Language Domain

Lacuna Fund language datasets create openly accessible text and speech resources that fuel natural language processing technologies in diverse languages across low- and middle-income contexts globally. Explore and download released datasets below.

2020 Awards

Description: This dataset is the first large-scale human-annotated Twitter sentiment dataset for Hausa, Igbo, Nigerian-Pidgin, and Yorùbá, the four most widely spoken languages in Nigeria. 

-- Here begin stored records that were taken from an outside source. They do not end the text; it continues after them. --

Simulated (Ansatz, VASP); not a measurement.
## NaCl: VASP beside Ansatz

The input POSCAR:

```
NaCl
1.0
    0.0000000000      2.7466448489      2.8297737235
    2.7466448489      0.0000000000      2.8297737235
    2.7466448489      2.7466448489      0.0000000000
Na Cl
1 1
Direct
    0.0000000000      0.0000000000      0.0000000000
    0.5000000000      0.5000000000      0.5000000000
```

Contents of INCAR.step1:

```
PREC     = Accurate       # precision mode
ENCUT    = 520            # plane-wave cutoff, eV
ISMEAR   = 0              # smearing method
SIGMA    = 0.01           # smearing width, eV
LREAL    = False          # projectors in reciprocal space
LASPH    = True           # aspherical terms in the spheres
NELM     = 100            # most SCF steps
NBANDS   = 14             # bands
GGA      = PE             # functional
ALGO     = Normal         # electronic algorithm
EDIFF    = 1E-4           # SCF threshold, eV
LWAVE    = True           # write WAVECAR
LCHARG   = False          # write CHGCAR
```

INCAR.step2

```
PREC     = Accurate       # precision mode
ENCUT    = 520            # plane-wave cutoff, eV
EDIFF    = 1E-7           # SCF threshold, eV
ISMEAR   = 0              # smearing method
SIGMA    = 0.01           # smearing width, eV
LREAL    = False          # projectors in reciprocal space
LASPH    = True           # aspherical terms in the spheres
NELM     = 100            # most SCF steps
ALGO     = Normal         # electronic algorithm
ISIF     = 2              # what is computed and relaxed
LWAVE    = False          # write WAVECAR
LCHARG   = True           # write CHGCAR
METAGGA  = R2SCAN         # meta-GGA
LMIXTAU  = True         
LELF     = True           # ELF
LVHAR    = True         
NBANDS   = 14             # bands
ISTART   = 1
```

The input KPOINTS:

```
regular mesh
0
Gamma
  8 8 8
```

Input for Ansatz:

Authors: Shamsuddeen Hassan Muhammad, David Ifeoluwa Adelani, Sebastian Ruder, Ibrahim Said Ahmad, Idris Abdulmumin, Bello Shehu Bello, Monojit Choudhury, Chris Chinenye Emezue, Saheed Salahudeen Abdullahi, Anuoluwapo Aremu, Alipio Jeorge, and Pavel Brazdil

Languages: Hausa, Igbo, Nigerian-Pidgin, and Yorùbá

Dataset: access here

Description: This evaluation dataset automatically quantifies the quality of machine translation systems for Afar, Amharic, Oromo, Somali and Tigrinya. 

Authors: Asmelash Teka Hadgu, Gebrekirstos G. Gebremeskel, Abel Aregawi

Translators: Afar – Mohammed Deresa, Yasin Nur; Amharic – Tigist Taye, Selamawit Hailemariam, Wako Tilahun; Oromo – Gemechis Melkamu, Galata Girmaye; Somali – Abdiselam mohamed, Beshir Abdi; Tigrinya – Michael Minassie, Berhanu Abadi Weldegiorgis, Nureddin Mohammedshiek

Languages: Afar, Amharic, Oromo, Somali and Tigrinya

Dataset: access here

Description: This project collected text and speech corpora for three languages in Kenya: Kiswahili, Dholuo and 3 Luhya dialects (Lumarachi, Logooli and Lubukusu). Primary data was collected from the respective language communities, which included Indigenous stories and narratives from student compositions, native language media stations, and publishers – in order to include genres of texts representative of everyday language use in the communities. A total of 4,442 texts were collected: 2909 for Swahili, 546 texts for Dholuo, 483 texts for Lumarachi, 135 texts for Lubukusu, and 359 texts for Logooli. A total of 1,152 files containing spontaneous speech data were collected, which total to 176 hours, 29 minutes, and 46 seconds: 104 files (19 hours, 10 minutes, 57 seconds) for Swahili, 512 files (99 hours, 3 minutes, 8 seconds) for Dholuo, 138 files (15 hours, 37 minutes, 46 seconds) for Lumarachi, 354 files (30 hours, 11 minutes) for Lubukusu, and annotated 44 files (12 hours, 26 minutes, 55 seconds) for Lulogooli.

Authors: Owen McOnyango (Maseno University), Florence Indede (Maseno University), Lilian D.A. Wanzare (Maseno University), Barack Wanjawa (University of Nairobi), Edward Ombui (Africa Nazarene University), Lawrence Muchemi (University of Nairobi)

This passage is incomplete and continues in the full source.